In this article, we’ll talk about trading with margin, or margin investing, and how to avoid margin calls.
Photo by andresvic on depositphotos
What is margin? I’ll give you a very specific example. Then we’ll talk about the advantages of margin trading, the dangers, and these so-called maintenance requirements.
What is a margin call? It’s bad when it happens, so we will cover how to respond when it does. We’ll also talk about portfolio margin.
What Is Buying On Margin?
Margin is basically borrowing money from your broker, on your brokerage account. You can think of it as a loan. Margin trading, as you’ll see in an example here in just a moment, allows you to buy more stocks than you’d be able to do normally with borrowed funds.
To trade on margin you need a margin account. This is different from a regular cash account in which you trade using the money that you have in your account. You are also borrowing money from your broker.
By law, your broker is required to obtain your consent to open a margin account, meaning the broker cannot simply turn your account into a margin account. It doesn’t work like this.
A margin account may be part of your standard account opening agreement where the broker asks you, “What account do you want to open? Do you want to open a margin account and we will give you more money? Or do you want to have a cash account?”
How It Works
By law, an initial investment of at least $2,000 to your account balance is required for a margin account, but some brokers require more. This deposit that you have initially, it’s also known as the minimum margin, and once the account is open and operational, you can borrow up to 50 percent of the purchase price of the stock.
For example, let’s just say that you put $10,000 in cash into a margin account. This means you can borrow another $10,000 from your broker. You don’t have to do this as it’s basically like a line of credit, so you can borrow less, or you can borrow none at all.

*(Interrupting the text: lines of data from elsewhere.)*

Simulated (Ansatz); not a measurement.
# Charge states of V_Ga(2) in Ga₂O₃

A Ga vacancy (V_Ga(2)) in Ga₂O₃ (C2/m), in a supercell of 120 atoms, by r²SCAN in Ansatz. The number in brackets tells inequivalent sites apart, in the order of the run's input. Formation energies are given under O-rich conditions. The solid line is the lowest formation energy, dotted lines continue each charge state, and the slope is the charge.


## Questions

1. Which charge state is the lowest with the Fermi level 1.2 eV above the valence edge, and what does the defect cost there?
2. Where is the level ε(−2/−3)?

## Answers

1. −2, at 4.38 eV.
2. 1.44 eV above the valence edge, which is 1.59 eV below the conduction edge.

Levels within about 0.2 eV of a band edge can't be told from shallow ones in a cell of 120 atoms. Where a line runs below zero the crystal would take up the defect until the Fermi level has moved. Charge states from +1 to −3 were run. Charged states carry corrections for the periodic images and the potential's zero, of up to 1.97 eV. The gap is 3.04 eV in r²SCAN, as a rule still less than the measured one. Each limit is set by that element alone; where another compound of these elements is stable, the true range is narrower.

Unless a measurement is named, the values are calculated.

The important thing is you can keep your loan on the margin as long as you want, provided you fulfill your obligations, such as paying interest on time.
When you sell the stock in a margin account it’s pretty much like selling your house. At first, the proceeds go to your broker against the repayment of the loan. Much like a mortgage, when you sell your house the bank is being paid first.
Now there’s a restriction called the maintenance margin, which is the minimum account balance you must maintain before your broker will force you to deposit more funds or sell stock. And when that happens, it’s a margin call, and we’ll talk about this in a moment.
An Example On Using Margin
Let’s say you’re putting $10,000 cash in your margin account. Your broker will loan you another $10,000. That is UP TO $10,000. This is borrowed money but again, you don’t have to. This means that you have a buying power of $20,000.
Let’s just do an extreme and let’s say with this buying power of $20,000, you are buying 100 shares of a stock that is worth $200. So this means that now you’re using every single cent of your buying power in the account, but there’s a reason why I’m using this extreme here.
Now, when you do this, $10,000 of this $20,000 is your cash, and $10,000 is the borrowed money on your brokerage account. On the $10,000 you borrowed from your broker, you’ll pay interest. But why would you consider doing this and trade on margin?
Advantages of Margin Trading
For example, let’s just say the stock rises by 25% from $200 to $250. What does this mean? Now, your portfolio value is 100 shares that you have, times $250. This means it is worth $25,000 in total.
Now keep in mind, this $25,000 in your portfolio means you have a profit. It went from $20,000 to $25,000. This is a profit of $5,000.
$10,000 was your cash to start off with. Based on this $10,000, that is a 50% increase because you made $5,000 based on your original $10,000.
If you think about it, the stock only rose 25%, but you made twice as much money because you leveraged your account using margin.
Dangers of Trading On Margin
What are the dangers of trading on margin? Let’s look at this the other way around. If that same stock dropped by 25%, and it drops from $200 where you bought it to $150, your portfolio value is now 100 times $150. This means $15,000 is what your portfolio is now worth.
How much are you losing? You had $20,000, but now you only have $15,000, so this means that you have a loss of $5,000. Based on your initial $10,000, this is a loss of 50% even though the stock only dropped 25%.
As you can see, leverage and margin is a double-edged sword. You can make money twice as fast but you can also lose money twice as fast. You must know what you are doing before using margin and have realistic risk tolerance. There definitely is risk involved.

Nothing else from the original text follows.